Legacy modernisation vendor Micro Focus has announced COBOL for Eclipse, expanding versions of the Net Express and Server Express platforms to the Eclipse open source ecosystem.
The new launch offers enterprises an integrated development environment across multiple platforms, enabling increased agility and productivity as well as savings of up to 40% of development costs.
The offering aims to enable users to create the same development environment across Windows, Linux and UNIX. It is said this will mean users can switch between languages and platforms and continue to use the tools they are familiar with.
Stuart McGill, CTO at Micro Focus, said: “The release of COBOL for Eclipse is an important step for Micro Focus as we look to provide our customers with the tools needed to develop applications across any environment.”
“Enterprises today are putting a premium on cutting costs and increasing flexibility, and we’re responding by helping developers improve productivity with support for the leading cross-platform integrated development environment. Eclipse is the de facto standard Java development environment, and it is critical that developers in this ecosystem have access to tools enabling them to create the COBOL-based applications at the heart of their business.”
Micro Focus says that one of the main benefits of enabling companies to develop tools across multiple environments will be the ability to move applications to a SOA or cloud computing architecture without having to go through costly and time-consuming code re-writes.
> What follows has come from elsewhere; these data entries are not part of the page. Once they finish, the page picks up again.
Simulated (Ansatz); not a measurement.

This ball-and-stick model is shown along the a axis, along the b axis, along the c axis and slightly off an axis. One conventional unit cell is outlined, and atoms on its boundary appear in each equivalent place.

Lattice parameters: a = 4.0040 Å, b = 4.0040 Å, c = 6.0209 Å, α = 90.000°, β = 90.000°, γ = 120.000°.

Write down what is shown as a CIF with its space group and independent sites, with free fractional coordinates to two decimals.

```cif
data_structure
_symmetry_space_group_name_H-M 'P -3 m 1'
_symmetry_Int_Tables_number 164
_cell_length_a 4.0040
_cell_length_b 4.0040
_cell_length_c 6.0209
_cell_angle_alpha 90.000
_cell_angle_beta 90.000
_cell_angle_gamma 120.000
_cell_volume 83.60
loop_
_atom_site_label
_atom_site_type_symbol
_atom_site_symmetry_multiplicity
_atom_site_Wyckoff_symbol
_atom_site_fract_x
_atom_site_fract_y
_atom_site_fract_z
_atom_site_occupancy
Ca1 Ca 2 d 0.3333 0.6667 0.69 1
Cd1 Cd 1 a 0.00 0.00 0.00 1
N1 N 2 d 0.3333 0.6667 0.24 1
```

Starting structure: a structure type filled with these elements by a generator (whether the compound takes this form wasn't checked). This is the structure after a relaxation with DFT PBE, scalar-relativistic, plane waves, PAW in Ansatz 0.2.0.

McGill said: “Across the enterprise, COBOL houses mission-critical business logic that must be captured as applications are developed and modernised. As infrastructures evolve and we start seeing more and more applications built as Web services, as part of a service oriented architecture or on the cloud, flexibility becomes paramount.”
“These tools enable developers using the world’s most popular cross-platform IDE to take advantage of COBOL tools, helping them create a solid foundation for contemporary applications and services.”